1 day after Texas governor signs controversial law, SB4, ACLU files legal challenge

2024-12-25 21:21:03 source:lotradecoin transaction processing speed category:reviews

Texas civil rights organizations and El Paso County on Tuesday sued the Texas Department of Public Safety, challenging a new law that empowers state law enforcement to detain and deport migrants entering or living in the U.S. illegally.

The ACLU filed the lawsuit in U.S. District Court for the Western District of Texas in Austin on behalf of El Paso County and two immigrant advocacy organizations, El Paso's Las Americas Immigrant Advocacy Center and Austin-based American Gateways.

In the complaint, the ACLU calls Texas Senate Bill 4 "patently illegal," and says it violates "the federal government’s exclusive immigration powers and the sensitive foreign policy implications of these powers."

The Texas law takes "control over immigration from the federal government" and deprives immigrants of their rights under federal law, according to the complaint. The complaint asks the court to prevent enforcement of S.B. 4 before the law takes effect on March 5.

Texas Gov. Greg Abbott didn't immediately respond to USA TODAY's request for comment on Tuesday. A spokesman for the Texas Department of Public Safety also didn't respond to a request for comment.

Abbott on Monday signed Senate Bill 4 into law in Brownsville, Texas. He said it and two other laws dealing with border security will "better protect Texas and America."

"President (Joe) Biden’s deliberate inaction has left Texas to fend for itself," Abbott said in a statement on Monday. "These laws will help stop the tidal wave of illegal entry into Texas, add additional funding to build more border wall and crackdown on human smuggling."

Senate Bill 4 passed both houses of the Texas Legislature in November. The legislation mirrors the federal law that makes illegal entry at the U.S. border a misdemeanor and illegal re-entry a felony.

El Paso County Judge Ricardo Samaniego said the law will put a financial burden on the county. The county would be tasked with providing detention space for an expected increase in migrant detainees, arrested by state authorities. A new jail could cost upward of $40 million, he said.

"We feel its unconstitutional what they are doing, and it’s unlike us," Samaniego told USA TODAY. "We want to continue to be us – humanitarian, above the fray of the political stuff."

In a county where interstate highways overlook the low skyline of Ciudad Juárez, Mexico, and thousands of people legally crisscross the U.S.-Mexico border daily, civil rights advocates say lawful residents and U.S. citizens will inevitably be targeted.

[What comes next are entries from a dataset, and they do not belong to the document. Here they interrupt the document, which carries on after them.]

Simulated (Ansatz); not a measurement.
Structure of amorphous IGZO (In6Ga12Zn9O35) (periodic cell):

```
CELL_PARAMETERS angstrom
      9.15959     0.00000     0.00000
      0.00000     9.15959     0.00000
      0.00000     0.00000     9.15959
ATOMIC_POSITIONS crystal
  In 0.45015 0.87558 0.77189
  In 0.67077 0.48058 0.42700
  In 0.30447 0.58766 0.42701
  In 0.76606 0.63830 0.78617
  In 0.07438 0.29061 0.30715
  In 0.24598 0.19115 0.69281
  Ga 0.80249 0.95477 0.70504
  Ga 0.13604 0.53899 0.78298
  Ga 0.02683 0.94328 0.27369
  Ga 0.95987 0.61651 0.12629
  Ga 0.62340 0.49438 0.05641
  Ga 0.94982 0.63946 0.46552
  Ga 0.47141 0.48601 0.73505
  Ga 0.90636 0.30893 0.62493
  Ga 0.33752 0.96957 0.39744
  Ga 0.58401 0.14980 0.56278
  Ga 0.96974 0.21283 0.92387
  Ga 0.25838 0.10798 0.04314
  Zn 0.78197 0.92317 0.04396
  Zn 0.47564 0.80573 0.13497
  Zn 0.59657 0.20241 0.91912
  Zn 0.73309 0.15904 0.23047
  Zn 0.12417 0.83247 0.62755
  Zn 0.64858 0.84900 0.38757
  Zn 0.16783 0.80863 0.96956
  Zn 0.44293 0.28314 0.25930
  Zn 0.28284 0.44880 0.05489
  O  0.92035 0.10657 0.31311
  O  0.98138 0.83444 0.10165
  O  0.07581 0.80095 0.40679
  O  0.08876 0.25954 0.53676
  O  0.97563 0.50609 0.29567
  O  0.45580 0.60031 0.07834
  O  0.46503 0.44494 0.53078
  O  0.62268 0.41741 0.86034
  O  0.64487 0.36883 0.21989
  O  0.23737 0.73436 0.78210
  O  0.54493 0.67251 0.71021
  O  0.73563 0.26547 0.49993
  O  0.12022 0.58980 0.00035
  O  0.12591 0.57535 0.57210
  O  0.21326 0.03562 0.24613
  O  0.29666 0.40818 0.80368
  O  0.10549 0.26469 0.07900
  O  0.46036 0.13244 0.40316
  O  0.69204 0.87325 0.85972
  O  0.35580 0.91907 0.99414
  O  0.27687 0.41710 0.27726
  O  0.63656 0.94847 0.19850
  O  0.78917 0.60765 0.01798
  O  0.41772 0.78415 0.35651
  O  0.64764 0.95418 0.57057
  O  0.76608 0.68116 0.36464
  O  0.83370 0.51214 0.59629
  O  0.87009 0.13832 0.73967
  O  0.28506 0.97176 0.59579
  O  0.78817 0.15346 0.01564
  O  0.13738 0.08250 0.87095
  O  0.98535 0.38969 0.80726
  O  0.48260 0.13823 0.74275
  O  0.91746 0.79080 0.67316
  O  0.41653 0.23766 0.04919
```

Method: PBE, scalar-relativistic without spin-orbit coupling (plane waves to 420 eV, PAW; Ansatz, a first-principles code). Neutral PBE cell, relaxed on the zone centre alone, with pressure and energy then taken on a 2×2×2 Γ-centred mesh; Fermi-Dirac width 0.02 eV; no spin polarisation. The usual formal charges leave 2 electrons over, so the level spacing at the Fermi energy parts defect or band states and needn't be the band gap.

More than 80 percent of El Paso County residents identify as Hispanic, according to the U.S. Census Bureau, and many residents can trace their roots to Mexico within a generation or two.

The new Texas law is "rooted in anti-immigrant sentiment," said Marisa Limón Garza, executive director of Las Americas Immigrant Advocacy Center, a plaintiff in the lawsuit.

"We know in El Paso what that looks like. We’re the lucky ones who survived Aug. 3," she said, referring to the Aug. 3, 2019, racist mass shooting targeting Hispanics at an El Paso Walmart in which 23 people died.

Penalties for violating the law against illegal entry range from a class-A misdemeanor to a second-degree felony, which could lead to a 20-year jail sentence.